Monday, January 15, 2007

Shiite leaders unhappy with surge / Maliki gone if doesn't deliver?

"The Shiite-led government of Prime Minister Nuri Kamal al-Maliki has not publicly opposed the American troop increase, but aides to Mr. Maliki have been saying for weeks that the government is wary of the proposal. They fear that an increased American troop presence, particularly in Baghdad, will be accompanied by a more assertive American role that will conflict with the Shiite government’s haste to cut back on American authority and run the war the way it wants.
. . . It is an opinion that is broadly held among a Shiite political elite that is increasingly impatient, after nearly two years heading the government here, to exercise power without the constraining supervision of the United States. As a long-oppressed majority, the Shiites have a deep-seated fear that the power they won at the polls, after centuries of subjugation by the Sunni minority, will be progressively whittled away as the Americans seek deals with the Sunnis that will help bring American troops home.
These misgivings are broadly shared by Shiite leaders in the government, including some whom Mr. Bush has courted recently." [1]
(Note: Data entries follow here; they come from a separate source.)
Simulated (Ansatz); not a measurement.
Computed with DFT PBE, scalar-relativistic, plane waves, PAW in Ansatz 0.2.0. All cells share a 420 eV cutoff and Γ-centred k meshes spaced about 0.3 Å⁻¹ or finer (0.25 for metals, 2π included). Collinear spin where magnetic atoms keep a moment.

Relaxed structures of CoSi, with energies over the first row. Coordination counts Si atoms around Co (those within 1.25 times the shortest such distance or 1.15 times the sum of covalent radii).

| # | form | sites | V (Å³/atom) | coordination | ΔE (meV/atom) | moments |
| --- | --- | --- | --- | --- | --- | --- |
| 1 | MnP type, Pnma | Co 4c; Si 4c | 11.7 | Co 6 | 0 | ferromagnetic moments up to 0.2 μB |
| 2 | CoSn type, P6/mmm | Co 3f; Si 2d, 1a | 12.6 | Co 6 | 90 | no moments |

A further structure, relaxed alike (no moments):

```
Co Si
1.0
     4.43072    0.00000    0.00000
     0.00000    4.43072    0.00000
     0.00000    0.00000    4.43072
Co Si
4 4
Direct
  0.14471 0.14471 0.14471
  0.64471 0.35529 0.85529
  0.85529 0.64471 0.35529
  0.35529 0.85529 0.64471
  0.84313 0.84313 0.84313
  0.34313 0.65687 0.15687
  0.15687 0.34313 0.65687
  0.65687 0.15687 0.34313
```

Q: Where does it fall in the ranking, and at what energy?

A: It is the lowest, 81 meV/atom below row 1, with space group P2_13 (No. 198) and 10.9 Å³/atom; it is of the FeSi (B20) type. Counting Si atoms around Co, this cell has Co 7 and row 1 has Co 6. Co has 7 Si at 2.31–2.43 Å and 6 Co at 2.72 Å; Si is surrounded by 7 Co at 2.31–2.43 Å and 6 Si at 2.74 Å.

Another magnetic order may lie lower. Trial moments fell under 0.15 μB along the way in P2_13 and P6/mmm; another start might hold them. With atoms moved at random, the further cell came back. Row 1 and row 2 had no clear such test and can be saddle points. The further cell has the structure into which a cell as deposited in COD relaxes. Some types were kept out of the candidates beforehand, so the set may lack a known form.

"Testifying on Capitol Hill about the plan for the second straight day, Mr. Gates said that Iraqi lawmakers might decide to replace Iraq’s prime minister, Nuri Kamal al-Maliki, if he failed to take steps to carry out the new plan to regain control of Baghdad.
'The first consequence that he has to face is the possibility that he’ll lose his job,' Mr. Gates said. 'There are beginning to be some people around that may say, ‘I can do better than he’s doing,’ in terms of making progress.'
Administration officials have discussed among themselves whether they might need to withdraw support for Mr. Maliki if he doesn’t perform, notably by building a new coalition in the Iraqi Parliament.
. . . Mr. Gates conceded that the Iraqi government’s record of fulfilling its commitments is “not an encouraging one,” but said Mr. Maliki now seemed to him 'eager' to follow the plan worked out with American commanders." [2]

[1] The New York Times. Promising Troops Where They Aren’t Really Wanted. January 11, 2007.
[2] The New York Times. Republicans on Panel Back President’s Plan, Masking Divisions. January 13, 2007.